Turnbull on Tuesday ordered Australian law enforcement officials to test their readiness for a mass casualty attack in the wake of the Nov. 13 Paris attacks which killed 130 people.

Australia is conducting air strikes against Islamic State as part of a U.S.-led coalition, which has led to threats of retaliatory attacks.

"I have ... asked that our law enforcement agencies test their responses to a mass casualty attack," Turnbull said.

"This work is in addition to the extensive reform of our national security laws.... These laws ensure our agencies have all the tools required in the effort to keep us safe."

Turnbull reiterated there were no plans to change Australia's military tactics against Islamic State, despite some politicians calling for troops to be sent to Syria.

Australia has been on heightened alert for attacks by home-grown radicals since last year.

In September, police shot dead a Melbourne teenager after he stabbed two counter-terrorism officers. Last December, two hostages were killed when police stormed a central Sydney cafe to end a 17-hour siege by a lone gunman, who was also killed.
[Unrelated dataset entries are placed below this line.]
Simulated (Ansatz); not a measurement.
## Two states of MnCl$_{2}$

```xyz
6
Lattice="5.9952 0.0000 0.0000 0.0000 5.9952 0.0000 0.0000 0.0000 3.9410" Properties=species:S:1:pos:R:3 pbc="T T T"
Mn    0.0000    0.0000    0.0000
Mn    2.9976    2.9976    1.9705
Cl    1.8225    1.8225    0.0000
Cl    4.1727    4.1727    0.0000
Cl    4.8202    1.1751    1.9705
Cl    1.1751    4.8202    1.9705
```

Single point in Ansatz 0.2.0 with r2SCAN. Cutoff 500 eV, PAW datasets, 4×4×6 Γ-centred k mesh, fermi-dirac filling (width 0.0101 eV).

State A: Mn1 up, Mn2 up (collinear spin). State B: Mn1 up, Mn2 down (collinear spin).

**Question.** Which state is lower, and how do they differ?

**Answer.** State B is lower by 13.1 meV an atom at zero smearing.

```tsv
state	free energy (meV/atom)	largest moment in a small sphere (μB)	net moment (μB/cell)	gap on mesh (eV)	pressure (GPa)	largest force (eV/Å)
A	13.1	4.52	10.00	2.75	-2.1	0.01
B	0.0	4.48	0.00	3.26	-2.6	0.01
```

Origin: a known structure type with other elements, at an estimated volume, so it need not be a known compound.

Last month, a 15-year-old British boy was sentenced to life in prison for inciting an attack on a World War One commemorative event in Australia from his bedroom in northern England.

The discovery sparked a massive police operation in Melbourne that led to the arrest of five teenagers who were planning an Islamic State-inspired attack, authorities said.

About 120 Australians are believed to be fighting with Islamic State and other militant groups in Iraq and Syria, with several believed by intelligence agencies to hold leadership positions in Islamic State.